Second Time Lucky (1984) poster

Second Time Lucky (1984)

Rating:


UK/Australia/New Zealand. 1984.

Crew

Director – Michael Anderson, Screenplay – Ross Dimsey, Howard Grigsby & David Sigmund, Story – Dimsey & Sigmund, Producers – Brian W. Cook & Antony I. Ginnane, Cinematography – John R. McLean, Music – Garry McDonald & Laurie Stone, Special Effects – Kevin Chisnall, Production Design – David Copping. Production Company – Eadenrock.

Cast

Roger Wilson (Adam Smith), Diane Franklin (Eve), Jon Gadsby (Gabriel), Robert Helpmann (The Devil), Robert Morley (God), John-Michael Howson (Devil’s assistant)


Plot

God accepts a bet with The Devil that if the Garden of Eden were rerun again then The Devil could still succeed in tempting Mankind. At a party in the present-day, Adam Smith meets and is attracted to Evelyn or Eve. The party is then raided by the police. Adam is taken by a motorcycle officer – in reality the angel Gabriel – and whisked back to Eden. Eve is also placed there. Both their memories are wiped and they left in a state of innocence. Gabriel warns Adam of temptation by The Devil, something that will be signified by his getting an erection. Despite the warnings, the Devil succeeds in tempting Eve and she then seducing Adam. As they are both reincarnated throughout history – in Ancient Rome, on the World War II French battlefields, as gangsters in the 1930s and rock stars in the present day – Adam has to fight Eve’s attempts to sexually tempt him and to let true love win through.


I am certain in my belief that this witless softcore romp through Judaeo-Christendom is the possibly the worst film listed on this entire site. It was directed by Michael Anderson, a regular genre contributor, mostly known for the hatchet jobs he has conducted on otherwise excellent books, including the likes of George Orwell’s 1984 (1956), the classic pulp hero Doc Savage – The Man of Bronze (1975), Logan’s Run (1976) and Ray Bradbury’s The Martian Chronicles (tv mini-series, 1980). Here Anderson gets to take on and do a thorough botch-up on no less than The Bible itself. (See bottom of the page for Michael Anderson’s other genre credits).

Second Time Lucky is a film that is too stupid to consider taking its theological implications seriously. What is more annoying is the ill-thought out premise and the gross inconsistencies and illogicities that keep pricking their heads throughout the film – like how the script has Adam and Eve ignorant of their past selves in each era they are incarnated in, fair enough, but will then blatantly ignore this whenever it suits a particular part of the story. Or how it will frequently have Eve fully conversant with her new surroundings yet Adam totally confused.

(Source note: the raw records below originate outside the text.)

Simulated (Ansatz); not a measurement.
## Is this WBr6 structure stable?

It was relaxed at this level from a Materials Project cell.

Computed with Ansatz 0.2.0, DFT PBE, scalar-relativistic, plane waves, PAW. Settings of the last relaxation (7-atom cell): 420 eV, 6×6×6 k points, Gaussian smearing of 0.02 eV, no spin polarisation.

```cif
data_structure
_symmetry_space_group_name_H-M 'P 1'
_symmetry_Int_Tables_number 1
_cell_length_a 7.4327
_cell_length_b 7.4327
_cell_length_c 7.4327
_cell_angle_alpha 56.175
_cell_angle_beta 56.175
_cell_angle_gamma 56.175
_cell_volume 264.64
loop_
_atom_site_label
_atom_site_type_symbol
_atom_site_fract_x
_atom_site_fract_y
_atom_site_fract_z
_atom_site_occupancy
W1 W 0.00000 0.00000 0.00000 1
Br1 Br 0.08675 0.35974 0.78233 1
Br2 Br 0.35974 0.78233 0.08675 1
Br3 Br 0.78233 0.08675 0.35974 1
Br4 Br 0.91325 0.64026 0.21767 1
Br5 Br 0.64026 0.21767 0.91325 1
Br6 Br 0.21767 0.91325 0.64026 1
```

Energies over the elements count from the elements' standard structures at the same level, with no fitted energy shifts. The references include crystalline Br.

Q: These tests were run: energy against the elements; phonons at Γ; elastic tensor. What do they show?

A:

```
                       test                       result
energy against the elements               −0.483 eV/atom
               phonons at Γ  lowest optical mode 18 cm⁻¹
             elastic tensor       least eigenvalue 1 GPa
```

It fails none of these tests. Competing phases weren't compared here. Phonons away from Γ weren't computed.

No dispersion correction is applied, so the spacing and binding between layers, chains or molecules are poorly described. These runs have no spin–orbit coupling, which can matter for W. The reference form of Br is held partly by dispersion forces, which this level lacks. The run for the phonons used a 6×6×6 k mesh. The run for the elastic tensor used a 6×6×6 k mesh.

The first three sequences, set in Eden, Rome and WWII era Occupied France are beset by some of the most hideous innuendos – the sights of Jon Gadsby lecturing Roger Wilson as to how his erection is the sign of temptation or Robert Helpmann’s camping as The Devil are almost unwatchably embarrassing. However, in the subsequent sequences the story starts to incredibly enough take itself seriously, winding up to a dreadfully sincere homily on true love. Although the credibility of such is thrown away by such prize moments as when Diane Franklin bares her breasts as targets for her firing squad. Michael Anderson directs with his customary leadenness, which only makes all the innuendo and smutty jokes flop like limp balloons.

Considering the degree to which Diane Franklin substantially displays her naked body throughout and the amount of sexual innuendo, it is surprising that Second Time Lucky was only released with a PG certificate in many countries. The one plus is the New Zealand location photography (although a sheep station fails to make a convincing stand-in for Occupied France). It is interesting how the natural landscape of New Zealand seems to represent the untouched, unspoiled Eden – in the early 1980s, the Bo Derek project Eve and That Damned Apple was also projected to come to NZ to shoot, although this failed to go ahead.

Michael Anderson’s other genre films include an adaptation of George Orwell’s 1984 (1956); The Shoes of the Fisherman (1968), a political thriller concerning a near-future Pope; Doc Savage, The Man of Bronze (1975), based on the pulp hero; the dystopian sf film Logan’s Run (1976); the killer whale film Orca (1977); the psycho-thriller Dominique (1978); the tv mini-series adaptation of Ray Bradbury’s The Martian Chronicles (1980); the thriller Bells/Murder by Phone/The Calling (1981) about killer telephone calls; the John Varley time travel film Millennium (1989); the tv movie remake of 20,000 Leagues Under the Sea (1997); and The New Adventures of Pinocchio (1999).